I cried over memories of abandonment that created the independent soul I am today. I cried over the idea of being 30-something and not married like I’d planned, which sparked questions like “Am I doing this to run away? Am I going to be happy?” I cried at the thought of leaving my beloved Champ, who is my baby in every sense that it could mean to a loving pet parent with no human children. I cried over the joy I feel for setting my mind to something and going after it, while at the same token thinking, “Why do I have to be so dern strong-willed; this is why I’m single!” I cried about feeling lonely, being afraid of being alone, and moving to a country where I could possibly face that lonely several times over. I was miserable. I was sad. I was exhausted. I was losing the energy to self-motivate.

So I prayed. Out loud. As I cried. Asking for a sign. “Higher power, higher being, higher self, Universe, angels and celestial beings, God, mom, someone. Am I supposed to do this?”

I went to bed just hoping to sleep the whole night through.

I woke up the next morning about five minutes before my alarm went off. I wanted to cry again just out of sheer happiness! I slept!!

It was a sign. Something was shifting.

I reached out to a contact of an organization I’d been eyeing for a while – Greenheart Travel. Their mission at its core is primarily to make the world a better place through travel.

It is no secret that travel changes one’s perspective. Those who do not travel, who only know their surroundings and are not exposed to other cultures and ways of life are significantly at a disadvantage from those who do. I remember my first trip to another country with my sister. It opened our eyes and sparked a desire to travel the world even more. We were changed forever.

I emailed the contact, Sara, asking if I could be added back to their subscription list. I’d previously subscribed for updates, but, after seeing the program costs, decided I couldn’t afford to fork over more money in this transition. I’d already spent about $1000 on the TEFL certification, and, having my credentials, was fairly confident I would have no problem finding a job and a place to stay. Fairly.

Until I wasn’t.

Sara responded quickly that I was confirmed back on the list. I wanted to do the program, but the program costs were just not ideal for my budget.

I remembered I saw a post on their Facebook page that they offered a scholarship, funds of which would apply toward the program fee.

But I was a day late. The scholarship deadline had passed just the day before.

I emailed Sara and humbly asked if there were any way I could still apply. I figured, what’s the worst that could happen. If the answer was no, it was no, but I had to try. I had to ask.

Sara responded if I could get all the materials to her as soon as possible I could be reviewed. Another sign!

The requirements included a letter of recommendation from my supervisor, a video essay about my interest in the program and how I’d use it to be a change agent, and a photo essay of my hometown.

Time was not on my side, but I was determined to do everything in my power to submit all materials by the next day. I just had to try.
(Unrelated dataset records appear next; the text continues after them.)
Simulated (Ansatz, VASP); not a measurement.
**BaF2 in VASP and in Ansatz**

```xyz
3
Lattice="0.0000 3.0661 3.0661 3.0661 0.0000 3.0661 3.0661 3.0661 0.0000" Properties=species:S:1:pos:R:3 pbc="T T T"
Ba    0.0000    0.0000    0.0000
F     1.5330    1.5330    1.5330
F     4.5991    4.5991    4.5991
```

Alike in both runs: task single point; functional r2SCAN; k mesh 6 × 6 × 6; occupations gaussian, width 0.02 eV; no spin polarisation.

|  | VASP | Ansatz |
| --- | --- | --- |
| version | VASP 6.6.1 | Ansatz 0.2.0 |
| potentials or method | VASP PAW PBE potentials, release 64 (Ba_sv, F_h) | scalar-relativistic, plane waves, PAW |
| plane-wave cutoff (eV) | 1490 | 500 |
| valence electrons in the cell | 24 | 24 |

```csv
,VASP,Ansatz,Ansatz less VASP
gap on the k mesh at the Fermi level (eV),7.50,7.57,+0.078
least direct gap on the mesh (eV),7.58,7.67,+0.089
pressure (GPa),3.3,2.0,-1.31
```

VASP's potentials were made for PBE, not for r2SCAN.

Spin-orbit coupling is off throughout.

I ran to my supervisor and explained everything. I’m so fortunate to have a great relationship with my supervisor. He has come to the rescue on so many occasions – including this one. He helped me think of great landmarks or attractions I could snap photos of, and even added ideas to the list long after I’d left his office. He also allowed me to leave work a little early so I could get started on getting material for the photo essay.

Before leaving the office, I worked on my video essay. I recorded very possibly about 15 videos of myself, each one of which I felt was getting progressively worse. I was nervous and uneasy. I wanted it to be natural and relatable, but I either would leave something out or didn’t address all the questions they asked or went over the allotted time or the lighting was off or my eyes weren’t bright or or or… but I didn’t have much time, so I wound up going with the very first one and uploaded it to my YouTube so I could move on.

Thankfully, I work downtown where there is now no shortage of awesome places to attract visitors. I walked. I snapped. I walked. I snapped. I walked. I walked. I walked. I got my steps in for the day just in that treck alone! It was warm out, and I was sweating through my blazer, but I needed great captures. I wasn’t yet sure how I was going to present them, but I knew I was collecting some great material. On the way home I stopped by a few more popular tourist spots and local spots to capture yet more, so I could pick and choose my favorites.

The photo essay became this very blog, and I couldn’t be more proud. I’m a big fan of Thrillist when I want to see a new city, so I used some of its familiar format to make my own best-to-see in my city. I was very happy with the end result. Not bad for project with a time-crunch!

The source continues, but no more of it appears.